Vanguard Equity-Income VEIRX has one new manager who stood pat, while the other made upgrades.

Portfolio manager Matthew Hand of subadvisor Wellington Management runs two thirds of the fund’s assets solo, after longtime skipper Michael Reckmeyer retired effective June 30, 2022. Hand joined the firm and team in 2004 as an analyst, entered its portfolio manager training program in 2018, and rose to the portfolio’s helm alongside Reckmeyer in October 2021. This fund marks his first public experience as a portfolio manager.

As of Oct. 1, 2021, Sharon Hill runs the rest of the fund’s assets within Vanguard’s Quantitative Equity Group. Hill joined Vanguard in August 2019 as a quantitative investing veteran after two decades at Macquarie Group. She became a named manager here in early 2021 and took full charge following the retirements of James Stetler and Binbin Guo later that year.

While Hand retained Wellington’s process for its sleeve, Hill has made good changes for QEG’s portion. Like his predecessor, Hand invests in roughly 60-70 dividend-payers that he thinks have a nice balance of growth prospects and low valuation. Hill, however, has replaced a broad stock-selection model with one aimed at dividend-paying stocks.

The fund’s FTSE High Dividend Yield Index prospectus benchmark signals its income mandate. The QEG team hews closely to that index’s sector and stock weights. Wellington deviates modestly from the bogy’s sector weights but meaningfully with individual stocks. The yield focus makes the fund look quite different from the Russell 1000 Value Index, the large-value Morningstar Category benchmark.

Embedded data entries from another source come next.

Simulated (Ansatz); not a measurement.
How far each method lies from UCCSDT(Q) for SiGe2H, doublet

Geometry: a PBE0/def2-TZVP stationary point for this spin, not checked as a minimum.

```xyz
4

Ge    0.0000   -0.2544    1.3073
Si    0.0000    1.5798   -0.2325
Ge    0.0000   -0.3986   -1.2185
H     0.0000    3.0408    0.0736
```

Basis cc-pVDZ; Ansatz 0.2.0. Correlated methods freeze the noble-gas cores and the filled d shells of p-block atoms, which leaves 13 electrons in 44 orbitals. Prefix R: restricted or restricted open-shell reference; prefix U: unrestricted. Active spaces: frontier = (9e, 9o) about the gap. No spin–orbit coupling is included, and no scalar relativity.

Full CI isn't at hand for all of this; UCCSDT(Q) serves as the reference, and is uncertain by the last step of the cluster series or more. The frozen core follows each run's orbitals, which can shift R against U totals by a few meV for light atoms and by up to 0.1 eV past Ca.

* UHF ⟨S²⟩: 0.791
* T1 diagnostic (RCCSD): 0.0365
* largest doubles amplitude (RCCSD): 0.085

With very low costs relative to its actively managed peers, the Vanguard Equity-Income is a strong choice for equity-income seekers.

Vanguard Equity-Income: Performance Highlights

The strategy has a great long-term record and a decent one under the new managers.

Since the FTSE High Dividend Yield Index’s inception on Nov. 10, 2006, the fund’s investor shares have gained 9.1% annualized through March 31, 2024, leading the bogy’s 8.6% gain. Both substantially top the typical large-value category peer and category index Russell 1000 Value benchmark. From October 2021, when Wellington’s Hand officially took charge, through March 2024, the fund’s investor shares have gained an annualized 9.8%, topping the Russell 1000 Value Index’s 7.9% and average category peer’s 9.0% gains; however, it does lag the 10.0% mark of the FTSE High Dividend Yield Index prospectus benchmark.

In line with expectations that a dividend-focused fund should protect capital during market pullbacks, the fund did so in 2022′s global equity market selloff. While the Russell 1000 Value Index fell 7.5% for the year, the fund ended the year flat, a better showing than 90% of large-value peers. The fund’s income return for the year was 2.8% in 2022, also a top-decile result.

Vanguard Equity-Income’s stout defense has a trade-off: It often lags in rallies. So after 2022′s relative triumph, 2023 results were no surprise. While the category benchmark and typical large-value fund gained 11.5% and 11.6%, respectively, that year, this fund managed just 7.7%, which topped the 6.6% return from the FTSE High Dividend Yield Index.

The author or authors do not own shares in any securities mentioned in this article. Find out about Morningstar’s editorial policies.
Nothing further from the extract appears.